In all the animal kingdom, there could not be found a
“helper like him.” He alone, of all creatures, was really alone. And that
was not good! Before God could declare His creation “finished” and “very
good,” this all-important deficiency must be eliminated. God would provide
such a helper and companion for Adam, one “like” him, and yet different,
perfectly complementing him and completing God’s work.
Flesh of His Flesh
The account of the creation and formation of Eve is the
despair of theistic evolutionists. Even if one can bring himself to believe
that man evolved from an apelike ancestor and that this is what Scripture
means when it says Adam was formed from the dust of the ground, there seems
to be no way at all in which the account of Eve’s unique mode of origin can
be interpreted in an evolutionary context.

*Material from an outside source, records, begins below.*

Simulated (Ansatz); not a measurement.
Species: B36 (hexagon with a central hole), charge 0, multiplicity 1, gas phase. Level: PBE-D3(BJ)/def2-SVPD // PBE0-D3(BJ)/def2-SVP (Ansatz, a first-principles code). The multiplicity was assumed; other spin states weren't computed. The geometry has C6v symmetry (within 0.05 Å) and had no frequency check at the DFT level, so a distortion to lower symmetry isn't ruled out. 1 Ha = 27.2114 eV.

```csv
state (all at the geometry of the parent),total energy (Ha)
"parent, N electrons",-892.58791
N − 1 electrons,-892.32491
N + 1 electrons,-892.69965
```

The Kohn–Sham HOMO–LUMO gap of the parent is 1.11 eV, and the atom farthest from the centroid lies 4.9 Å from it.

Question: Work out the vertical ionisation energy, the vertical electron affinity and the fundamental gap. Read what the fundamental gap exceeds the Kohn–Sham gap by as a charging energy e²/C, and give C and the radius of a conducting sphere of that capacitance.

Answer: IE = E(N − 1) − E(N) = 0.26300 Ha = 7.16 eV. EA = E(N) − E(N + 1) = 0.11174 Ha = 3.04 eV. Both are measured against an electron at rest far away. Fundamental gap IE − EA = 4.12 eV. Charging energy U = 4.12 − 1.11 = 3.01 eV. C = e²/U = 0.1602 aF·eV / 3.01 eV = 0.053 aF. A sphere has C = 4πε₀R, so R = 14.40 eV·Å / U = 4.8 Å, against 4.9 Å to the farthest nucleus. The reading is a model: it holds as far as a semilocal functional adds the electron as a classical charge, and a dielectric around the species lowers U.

To make matters worse for the evolutionist, the New
Testament explicitly confirms the historicity of this record. “For Adam was
first formed, then Eve” (1 Timothy 2:13). “For the man is not of the woman,
but the woman of the man” (1 Corinthians 11:8). All other men have been born
of woman, but the first woman was made from man.
It is significant that the first human institution
established by God was that of marriage. The long period of human infancy
and helplessness requires careful protection and training of the children by
their parents. In His wisdom, God ordained that the home, built on the
mutual love and respect of husband and wife, should be the basic human unit
of authority and instruction.
From the authority of the father in the home there would
develop, as populations grew, the patriarchal and tribal systems, and,
later, still more elaborate governmental structures. Similarly, from the
fundamental activity of the parents in teaching and training their children,
schools and other educational institutions would eventually be established.
The church also, which has the function of teaching and authority in the
spiritual realm, is likewise patterned in many respects after the home.
The way in which God made the first woman is certainly
not what one would naturally expect. It would seem rather that He would form
her body in the same way He did Adam’s—directly out of the earth itself. But
instead He “built” her out of the body of Adam! Adam’s life would become her
life.
God must have had a good reason for “building up” Eve in
this peculiar way. From the New Testament we infer that there were certain
great spiritual truths which were being pictured in this symbolic action, as
well as the more immediately meaningful truth that Adam and Eve were truly
“one flesh” and should thus serve their Creator together in unity and
singleness of heart.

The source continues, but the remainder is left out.